Recommendation Systems
Build personalized suggestions like Netflix, Amazon, and Spotify. Match users with items they'll love.
Types of Recommendation Systems
Collaborative Filtering
"Users who liked what you liked also liked this." Based on user-item interactions. No item features needed.
Content-Based Filtering
"Because you liked Action movies, here's another Action movie." Based on item features (genre, description, etc).
Hybrid
Combines both approaches. Netflix uses collaborative + content-based + deep learning for best results.
Collaborative Filtering
User-User Collaborative Filtering
Find users similar to you, then recommend what they liked but you haven't seen yet.
User-Item Rating Matrix:
Movie1 Movie2 Movie3 Movie4
Alice 5 3 4 ? ← What will Alice rate Movie4?
Bob 3 1 2 3
Carol 4 3 4 5 ← Carol is similar to Alice
Dave 3 3 1 1
Alice ≈ Carol (similar ratings) → Recommend Movie4 to Alice (Carol gave it 5)

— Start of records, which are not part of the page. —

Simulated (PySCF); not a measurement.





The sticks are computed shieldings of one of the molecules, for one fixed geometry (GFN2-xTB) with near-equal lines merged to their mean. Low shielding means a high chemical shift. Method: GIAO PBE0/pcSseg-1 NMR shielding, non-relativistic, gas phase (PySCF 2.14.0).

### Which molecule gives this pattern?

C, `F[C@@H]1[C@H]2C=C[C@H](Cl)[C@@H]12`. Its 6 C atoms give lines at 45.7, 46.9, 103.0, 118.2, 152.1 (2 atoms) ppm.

Item-Item Collaborative Filtering
Find items similar to what the user already liked. More stable than user-user (items don't change, users do).
Code: Collaborative Filtering
import numpy as np
from sklearn.metrics.pairwise import cosine_similarity
# User-Item rating matrix (0 = not rated)
ratings = np.array([
[5, 3, 4, 0, 0], # Alice
[3, 1, 2, 3, 3], # Bob
[4, 3, 4, 5, 0], # Carol
[3, 3, 1, 1, 5], # Dave
[1, 5, 5, 2, 1], # Eve
])
users = ['Alice', 'Bob', 'Carol', 'Dave', 'Eve']
items = ['Movie1', 'Movie2', 'Movie3', 'Movie4', 'Movie5']
# --- User-User Similarity ---
user_sim = cosine_similarity(ratings)
print("User Similarity Matrix:")
for i, u in enumerate(users):
print(f" {u}: {np.round(user_sim[i], 2)}")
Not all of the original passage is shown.